Wednesday, August 4, 2010

Books (I Think) Everyone Should Read Part I

I'm going to start of with books that didn't make the list. I was going to create a top 10 list, and promptly put 20 items on it. I'm not even going to start on books that I think are excellent, but lack some feature of universal appeal.

So, in short, while you should read these, I've got another list of books that I think are more deserving of being read.

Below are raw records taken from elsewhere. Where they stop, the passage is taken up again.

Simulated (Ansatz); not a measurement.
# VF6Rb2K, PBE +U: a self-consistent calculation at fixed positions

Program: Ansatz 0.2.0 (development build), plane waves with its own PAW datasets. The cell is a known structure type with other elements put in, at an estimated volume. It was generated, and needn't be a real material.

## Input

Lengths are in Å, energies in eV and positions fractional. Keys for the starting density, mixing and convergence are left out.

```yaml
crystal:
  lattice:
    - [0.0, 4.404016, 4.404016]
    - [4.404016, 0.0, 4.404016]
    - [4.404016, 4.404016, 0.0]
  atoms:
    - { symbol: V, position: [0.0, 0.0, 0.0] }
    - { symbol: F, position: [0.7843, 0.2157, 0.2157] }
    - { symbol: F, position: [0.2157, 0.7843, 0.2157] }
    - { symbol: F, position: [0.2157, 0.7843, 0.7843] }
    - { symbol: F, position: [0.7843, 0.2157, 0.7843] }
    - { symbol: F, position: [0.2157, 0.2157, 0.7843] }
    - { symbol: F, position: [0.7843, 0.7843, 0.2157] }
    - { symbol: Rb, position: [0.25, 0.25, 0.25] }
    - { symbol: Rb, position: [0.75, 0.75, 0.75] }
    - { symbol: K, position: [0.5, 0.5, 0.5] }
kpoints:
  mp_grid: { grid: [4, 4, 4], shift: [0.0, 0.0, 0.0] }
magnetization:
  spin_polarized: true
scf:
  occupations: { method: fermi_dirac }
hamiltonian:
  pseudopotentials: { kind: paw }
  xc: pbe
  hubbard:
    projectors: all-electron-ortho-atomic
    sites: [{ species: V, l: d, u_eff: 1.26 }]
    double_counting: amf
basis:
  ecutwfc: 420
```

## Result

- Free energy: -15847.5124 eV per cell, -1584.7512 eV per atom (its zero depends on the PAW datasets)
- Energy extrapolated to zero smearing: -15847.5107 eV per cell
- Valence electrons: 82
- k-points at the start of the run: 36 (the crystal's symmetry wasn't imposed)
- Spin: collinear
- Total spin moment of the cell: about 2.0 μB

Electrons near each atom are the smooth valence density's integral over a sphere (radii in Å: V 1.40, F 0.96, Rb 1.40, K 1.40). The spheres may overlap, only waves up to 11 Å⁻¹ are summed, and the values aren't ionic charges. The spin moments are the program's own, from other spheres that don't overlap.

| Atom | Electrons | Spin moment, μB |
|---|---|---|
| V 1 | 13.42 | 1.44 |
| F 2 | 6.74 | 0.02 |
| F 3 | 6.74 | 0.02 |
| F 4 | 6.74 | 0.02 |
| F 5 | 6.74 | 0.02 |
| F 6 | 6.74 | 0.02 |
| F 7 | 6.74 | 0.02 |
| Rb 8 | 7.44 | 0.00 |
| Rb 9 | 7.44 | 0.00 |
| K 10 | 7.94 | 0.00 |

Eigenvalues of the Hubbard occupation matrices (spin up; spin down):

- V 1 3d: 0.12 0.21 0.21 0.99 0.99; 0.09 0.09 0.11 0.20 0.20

  • Ender's Game - Orson Scott Card If two alien races meet but cannot communicate, is one fated to exterminate the other? To what limits can you go to defend your entire species? This would probably be the first novel to move up to the main list if I expanded to 11, but I think this lacks just a touch of universal appeal.
  • Aesop's Fables - Not on the list because it's not a novel, but everyone should be able to come up several fables off the top of their head. "Grasp at the shadow and loose the substance", "Try to please everyone and you'll end up pleasing no one", "sour grapes", "slow and steady wins the race"
  • Grimm's Fairy Tales - See above, everyone should be able to come up with several Fairy Tales off the top of their head too.
  • 1001 Nights - Again, not a novel and not as familiar to Western culture as the first two, but still full of stories people are familiar with.
  • Neuromancer - William Gibson A novel about crime, drug abuse, artificial intelligence, and great wealth. Apart from that, it essentially launched an entire sub-genre of fiction, cyberpunk. It's amazing to think that this book was written before the 90's internet boom.
  • Diamond Age - Neal Stephenson If Neuromancer is a book about the age of computers, this is a book about the age of nanotechnology. In this novel, diamond is literally cheaper than glass. Carbon atoms are lined up in the proper pattern by a fabricator to make diamond, but glass requires someone heating up sand in a fire. This novel raises questions of society, culture, education, and what it means to be a parent.
  • Little House on the Prairie - There is so much science fiction on my list, I thought for a long time on something to balance it. I think this is a good choice. Everyone probably knows the title of the book from the Michael Landon TV Show, and it's an interesting slice of life from 140 years ago.
  • Starship Troopers - Robert A. Heinlein First, forget everything and anything you might know about the Paul Verhoeven movie. In some ways, this is not on the main list because it is more political manifesto than space opera, and in other ways because the solution to organizing a society can't be as easy as Heinlein makes it out to be. However, reading this book will make you think.
  • Do Androids Dream of Electric Sheep - Philip K. Dick First of all, this is the book that inspired the movie Bladerunner. Second, it's the only book on my list that thinks about the question of how our relationship (after we've nuked the vast majority of them to extinction) with animals separates humans from androids, unless of course, the android hunting Deckard, who is very fond of his electric sheep, is an android himself.
  • The Omnivore's Dilemma - Michael Pollan - This non fiction, but you'll never look at a chicken nugget or think about a feed lot or a corn farm the same as you did before reading this book.

1 comment:

Caroline said...

do you have grimms fairtales? i've always wanted to read it!